Sunday 20 January 2019

2019: Counting and Cracking by S. Shakthidaran (directed by Eamon Flack)

Counting & Cracking by S. Shakthidharan.  A collaboration between Belvoir and Co-Curious in the Sydney Festival, at Sydney Town Hall, January 11 – February 2, 2019.

Reviewed by Frank McKone
January 20

Director – Eamon Flack; Cultural and Costume Advisor – Anandavalli; Set and Costume Designer – Dale Ferguson; Lighting Designer – Damien Cooper; Composer and Sound Designer – Stefan Gregory; Movement and Fight Director – Nigel Poulton; Accent Coach – Linda Nicholls-Gidley.

Cast:
Prakash Belawadi – Apah and others
Nicholas Brown – Hasanga and others
Jay Emmanuel – Young Thirru and others
Rarriwuy Hick – Lily and others
Antonythasan Jesuthasan – Older Thirru and others
Nadie Kammallaweera – Older Radha
Ahilan Karunaharan – Sunil and others
Monica Kumar – Young Dhamayanthi, Swathi and others
Ghandi Macintyre – Priest, Hopper Cart Man and others
Shiv Palekar – Siddhartha and others
Monroe Reimers – Jailor, Vinsanda and others
Hazem Shammas – Ismet, Mr Levy and others
Nipuni Sharada – Young Nihinsa
Vaishnavi Suryaprakesh – Young Radha
Rajan Velu – Fundraiser, Bala, Maithra and others
Sukania Venugopal – Older Nihinsa, Aacha, Older Dhamayanthi and others

Musicians:
Kiran Mudigonda; Janakan Raj; Venkhatesh Sritharan

Counting & Cracking: stage setting in Sydney Town Hall
Photo: Frank McKone

The gestation of this play has been very long, since S. Shakthidharan’s Australia Council Young Artists Initiative grant in 2008, then the beginning of collaboration with Belvoir in 2013 and travel around the world including gaining family permissions in Australia (Yolngu), Sri Lanka (Colombo, Jaffna, Kayts, Batticaloa).  “We travelled to London, Delhi, Bangalore, Chennai, Singapore, Kuala Lumpur [and] spoke to people in Paris, Wellington, Toronto, New York….Together it has taken our two companies six years to bring everything into alignment”, wrote director Eamon Flack.
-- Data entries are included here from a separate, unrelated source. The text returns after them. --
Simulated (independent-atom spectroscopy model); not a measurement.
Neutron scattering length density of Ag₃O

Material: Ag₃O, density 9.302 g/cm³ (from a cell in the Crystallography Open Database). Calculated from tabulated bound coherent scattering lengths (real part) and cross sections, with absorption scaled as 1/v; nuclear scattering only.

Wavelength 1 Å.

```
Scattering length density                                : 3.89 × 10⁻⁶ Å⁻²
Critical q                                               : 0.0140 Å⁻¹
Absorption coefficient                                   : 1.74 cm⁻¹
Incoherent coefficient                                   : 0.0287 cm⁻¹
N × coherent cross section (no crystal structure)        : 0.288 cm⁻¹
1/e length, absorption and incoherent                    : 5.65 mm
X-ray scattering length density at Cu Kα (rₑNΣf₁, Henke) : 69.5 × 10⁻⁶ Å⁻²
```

I understand the need for migrants to find the truth about their origins.  Only after my arrival here in 1955 and my father’s death in 1989, did my mother tell me important truths about my birth and why she had migrated from England and had never gone back, even for a visit.  In the meantime I became thoroughly Australian with, even after visits there, no desire to live in England again.

So I recognised why the audience gave a standing ovation to Counting & Cracking, as we came to understand how very-much-Australian Sid (that is Siddhartha) was born in Australia because his mother Radha had to escape from Sri Lanka even while pregnant, because she (Sinhalese) had insisted on marrying Thirru (a Tamil) who she believed was killed, since his sister had joined the Tamil Tigers.  “Counting and Cracking is a work of fiction”, writes Shakthi, “and there is no intention for any of its characters to represent or reference anyone in real life.  Nevertheless, real life has occasionally worked its way into the story, as it almost always does.”

Hazem Shammas as Ismet; Shiv Pakelar as Siddhartha; Rarriwuy Hick as Lily; Nadie Kammallaweera as Older Radha
Photo: Brett Boardman
Behind Sid’s story was the rise of post colonial Sri Lankan nationalism.  English had been made the official language, keeping the dominance of Sinhalese over Tamil at bay.  In the play the motto of Radha’s father, a Government minister in a time of election conflict, said “Two languages, one country; one language, two countries”.  But social status and economic benefit flowed to Sinhalese/English speakers; poverty and low status was the lot of Tamil speakers.  As Tamils were attacked – shopkeepers in Colombo to the Tigers in the north of the island – and Sinhala was made the only official language, Radha’s father was arrested and kept in home detention – for his own safety, despite his high status – and the time came for Radha to be given a visa by Australia, through unspoken diplomatic channels.

The story on stage was complicated in Act 2 by flashbacking to Radha’s grandfather’s generation to tell the story of her birth, upbringing and marriage.  While in the present time, Siddhartha and Lily – a young Yolgnu woman from Yirrkala in far-northern Australia – were meeting at university and falling in love.  In addition, Radha, by now 21 years away from Sri Lanka, was found to be attractive by Ismet from Lebanon – and she found herself responding to his rather Australian-style direct sense of humour.  Would she remain faithful to the memory of Thirru?

Shiv Palekar and Rarriwuy Hick
as Siddhartha and Lily
Photo: Brett Boardman




Nadie Kammallaweera as Older Radha
Photo: Brett Boardman








Antonythasan Jesuthasan as Older Thirru
Photo: Brett Boardman






















But am I cynical to point out that, of course, Thirru is found to have been hidden in jail all this time.  Radha had been expected by her family to agree to an arranged marriage to Sinhalese Hasanga, whose continuing search for Thirru is finally rewarded when Thirru is released – but as a trap to catch anti-government sympathisers against the 20-year war against the Tamil Tigers.  Hasanga has become a journalist, and is at risk because he reports both sides of the conflict, but has knowledge to keep threats at bay.  He now gets Thirru on a boat to India, after phoning Radha and putting Thirru on to allay her disbelief.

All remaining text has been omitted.